I’ve always been a fan of hiking during satsukibare (五月晴れ), which, along with akibare (秋晴れ）are the two best times for fair weather hiking in Japan. Satuskibare is the time between the breakup of the winter monsoon and the start of the summer rain front, so it was with great enthusiasm that I boarded a night bus bound for Nagano city in mid-May.

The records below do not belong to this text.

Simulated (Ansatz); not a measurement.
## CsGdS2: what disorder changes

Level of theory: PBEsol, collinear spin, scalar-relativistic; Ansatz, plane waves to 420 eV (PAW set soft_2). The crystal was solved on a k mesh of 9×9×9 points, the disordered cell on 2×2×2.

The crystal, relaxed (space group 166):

The bus rolled into Nagano at a quarter to 7, allowing me enough time to grab some quick supplies before jumping on the first bus to Togakushi Kogen, the start of the hike. It had rained the night before, but the clouds were breaking up, and I was praying that the weather would be OK in the hills. I finally got to the start of the hike around 8:45am, and was so happy to see the sun out! The first part of the hike was through a cow pasture, and it’s the one of the few animals that I’m absolutely terrified of, thanks to a traumatic run-in with a bull as a child. Luckily, the creatures were nowhere to be found, and the site of the cherry blossoms in full bloom put my mind at ease.
I could see the peaks of Mt. Togakushi didn’t have too much snow left on them, so I was wondering if I’d need my crampons at all. The trail got steep rather quickly, and followed a wonderful stream that was gushing with fresh snow melt. I reached the emergency hut around 10am, where I got my first glimpse of Mt. Takazuma. “Holy cow!”, I moaned, as the obelisk-shaped peak darted towards the sky, completely covered in white! I was expecting a snow field on the saddle, but not this. I took a quick break and started my climb towards Mt. Gojizo (五地蔵). I hit snow after about 5 minutes, and it was so soft and fluffy, having fallen just hours earlier. I definitely wasn’t expecting fresh snow in May, but there it was, directly before my eyes. Good thing I brought my crampons!
The snow got deeper and the wind was pretty strong, but the clouds were gone. Mt. Myoko and Hiuchi got a fresh coating, and Hakuba was looking as if winter never left. The top of Mt. Takuzuma looked so far away and oh so steep. I was beginning to wonder if I could actually make it to the top, especially since I’d forgotten my ice axe. It’s always a difficult choice deciding what to bring on hikes during the spring. Heavy-duty vs. light crampons? Axe axe vs. trekking pole? I went for a combination of both, bringing my 6-point crampons but opting for a sturdy hiking stick.
I descended to the saddle just below the summit and put on my climbing irons. This was it. I took a deep breath and started the long climb. There were huge drops off to the left side, so I made sure to stay as far right as I could. The snow was really hard and compact, and kick stepping was tough without toe crampons, but I compensated by grabbing whatever lay in my path: buried trees, plants, rocks, you name it. The wind was howling from the right, pelting me with ice pellets from the neighboring trees and threatening to blow me off the side of the peak. Still, I clambered on, taking it one agonizing step at a time. Miraculously I made it to the summit plateau, where the path flattened out significantly. I took a quick break on top and tried to calm myself from the adrenalin rush. 11:45am. Not bad for an under-equipped hiker in winter conditions!
I flew back down to the saddle, running and jumping for joy. The hard part was over, and I simply retraced my steps back to Togakushi, where I feasted on delicious soba and surprised a group of retirees when I spread my things on the pavement to dry. I made the 4pm bus back to Nagano, and dreamed of a day when I can come back and conquer the spiny ridge of Mt. Togakushi.